Bondi bonds on sea pool idea

Icebergs captain Matt Barry and Cottesloe Crabs president Neville Barker. The clubs are in close contact. Picture: Andrew Ritchie d407730
Icebergs captain Matt Barry and Cottesloe Crabs president Neville Barker. The clubs are in close contact. Picture: Andrew Ritchie d407730

‘I think it’s great, as it would teach people to swim, give disabled people access and be an assistance for winter swimmers,’ Mal Hynes, an Iceberg member since 1962, said from his home near Bondi Junction last week.

For the past 10 years, Mr Hynes has advised Cottesloe Surf Life Saving Club member Tom Locke about his proposal that would give WA swimmers a sheltered sea pool on the north side of Cottesloe Groyne.

Last Saturday, Iceberg and Cottesloe SLSC Crabs swimmers continued their 30-year rivalry, dubbed ‘Mates across the nation,’ in a friendly relay at Cottesloe Beach.

The next day about 450 winter swimmers, aged 18 to 88, from across Australia competed in the 38th annual Winter Swimming Association of Australia Championships at Challenge Stadium.

‘WA’s winter swimming talent would improve with a sea pool because you’re all swimming in heated pools now,’ Iceberg captain Matt Barry said.

University of WA researchers at the Centre for Water Research are using real- time wave and wind data from a buoy about 300m south of the groyne to test computer models of sea pool designs.

The models will gauge potential erosion patterns and ability of the pool to be flushed with fresh seawater in all conditions, before a final plan expected at the end of this year.

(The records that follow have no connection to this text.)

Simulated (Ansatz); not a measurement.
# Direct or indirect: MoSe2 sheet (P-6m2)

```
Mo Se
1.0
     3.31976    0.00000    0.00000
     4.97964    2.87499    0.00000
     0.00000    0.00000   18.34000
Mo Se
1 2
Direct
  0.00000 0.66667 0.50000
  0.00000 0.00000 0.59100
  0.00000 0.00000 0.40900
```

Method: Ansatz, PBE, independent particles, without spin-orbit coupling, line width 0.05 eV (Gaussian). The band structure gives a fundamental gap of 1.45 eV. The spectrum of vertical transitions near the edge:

Mr Locke said the design work had progressed to considering the structure of the extension, with concepts ranging from smaller rocks that replicated the look of the existing groyne to a narrower barrier comprising the pool’s outer wall.

‘The favoured option is where it looks like a series of small piles around the perimeter and rocks will be placed beside each pile,’ Mr Locke said. The design would allow a smoother surface inside the pool to protect swimmers and a rougher outside wall to absorb wave energy.